China's National Development and Reform Commission, along with other institutions, has jointly launched a super infrastructure plan worth 2 trillion yuan. This plan aims to build a nationwide intelligent computing network over the next five years to enhance the international competitiveness of the domestic artificial intelligence industry.
The blueprint sets clear goals for technological independence, requiring the share of local suppliers in key software and hardware to increase to over 80%. This move may lead to a reassessment and downward pressure on the market share of overseas companies like Nvidia (NVDA:US) and AMD (AMD:US) in China.
The project funding will mainly be raised through the issuance of ultra-long-term special government bonds with a maturity of over ten years and strategic industry investment funds. If the integration of the power grid and computing network is successfully achieved, the total expected investment could expand to 5 trillion yuan.
Policy Marginal Changes and Self-Sufficiency Supply Indicators
The nationwide computing hub network blueprint, drafted by the National Development and Reform Commission (NDRC) in conjunction with multiple ministries, is a key component of the top-level design of the six networks proposed earlier this year. To ensure supply chain security and independence, Beijing has set clear quantitative targets, aiming for local suppliers like Huawei, Alibaba (BABA:US), Biren Technology, and Moore Threads to provide at least 80% of intelligent computing chips and related technical support. Nine domestically developed computing chips have already passed official security reviews, laying a compliant foundation for large-scale replacement in key industries and public sectors. If this replacement process proceeds as planned, overseas chip giants may face pressure on their supply chains and marginal revenues in China.
Capital Expenditure Comparison and Low-Cost Factor Advantages
Although the direct investment of 2 trillion yuan over five years appears relatively modest compared to the combined capital expenditure of up to $725 billion by U.S. tech giants like Meta (META:US) and Microsoft (MSFT:US) in the AI field this year, China has significant infrastructure efficiency advantages in labor, component supply chains, and computing center construction costs. Analysts point out that if the supporting power grid upgrades and transmission infrastructure integration projects are included in the combined statistics, the total expected investment scale of this computing infrastructure project could rise to 5 trillion yuan, with its multiplier effect providing long-term support for the domestic capital goods and power equipment sectors.
Government Bond Issuance and Diversified Fund Allocation
In terms of funding support and fiscal tool selection, the central government will primarily rely on issuing ultra-long-term special government bonds to provide underlying cash flow. These debt instruments generally have a maturity of over ten years, aiming to match the construction cycle of long-term digital assets. Additionally, government-led strategic industry investment funds will act as the main co-investors, in conjunction with special low-interest loans from state-owned commercial banks, leveraging this to attract private capital participation. This diversified financing combination is expected to provide stable funding chain support for data center connectivity and subsequent operations without crowding out market liquidity.
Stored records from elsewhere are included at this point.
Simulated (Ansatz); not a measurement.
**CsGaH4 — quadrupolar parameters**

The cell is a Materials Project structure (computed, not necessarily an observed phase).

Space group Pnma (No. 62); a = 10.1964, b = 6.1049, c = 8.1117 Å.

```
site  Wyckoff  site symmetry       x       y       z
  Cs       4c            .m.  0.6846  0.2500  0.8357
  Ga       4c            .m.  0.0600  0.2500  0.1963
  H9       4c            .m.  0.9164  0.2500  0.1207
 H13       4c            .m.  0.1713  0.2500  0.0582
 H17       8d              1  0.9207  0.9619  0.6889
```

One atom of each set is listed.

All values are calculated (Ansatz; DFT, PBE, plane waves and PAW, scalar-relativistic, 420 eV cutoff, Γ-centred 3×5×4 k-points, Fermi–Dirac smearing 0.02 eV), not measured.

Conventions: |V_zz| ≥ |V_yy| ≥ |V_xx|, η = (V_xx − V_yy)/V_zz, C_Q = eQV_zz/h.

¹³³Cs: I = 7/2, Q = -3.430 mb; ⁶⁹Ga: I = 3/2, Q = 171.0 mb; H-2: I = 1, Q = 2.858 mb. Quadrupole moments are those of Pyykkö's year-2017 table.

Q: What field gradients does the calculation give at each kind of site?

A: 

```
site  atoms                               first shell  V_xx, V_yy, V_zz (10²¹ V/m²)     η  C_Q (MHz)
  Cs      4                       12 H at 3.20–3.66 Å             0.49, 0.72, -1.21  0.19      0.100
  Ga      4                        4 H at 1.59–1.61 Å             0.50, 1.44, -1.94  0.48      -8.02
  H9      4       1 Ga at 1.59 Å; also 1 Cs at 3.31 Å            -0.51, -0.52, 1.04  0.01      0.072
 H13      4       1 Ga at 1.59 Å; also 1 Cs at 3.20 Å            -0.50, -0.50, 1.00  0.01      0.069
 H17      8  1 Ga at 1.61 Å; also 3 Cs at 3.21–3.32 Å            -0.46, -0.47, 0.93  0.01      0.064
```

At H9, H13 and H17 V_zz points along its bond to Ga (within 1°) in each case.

Computing Resource Integration and Cross-Regional Industry Transmission
According to the planned schedule, the Chinese government aims to integrate the currently scattered and fragmented regional data facilities into a cohesive and efficient network by 2028. State-owned telecom operators like China Mobile (600941:CH) and China Telecom (601728:CH) will primarily be responsible for the daily operation and data transmission assurance of these new computing hubs. The establishment of a unified computing network will effectively reduce the digital transformation costs for high-energy-consuming and high-computing-demand enterprises in finance, intelligent manufacturing, and modern logistics. If resource allocation efficiency is released as planned, the marginal reduction in computing costs is expected to accelerate the iteration speed of domestic large models and guide digital industry investment and technical talent to achieve a gradient shift to energy-rich inland provinces.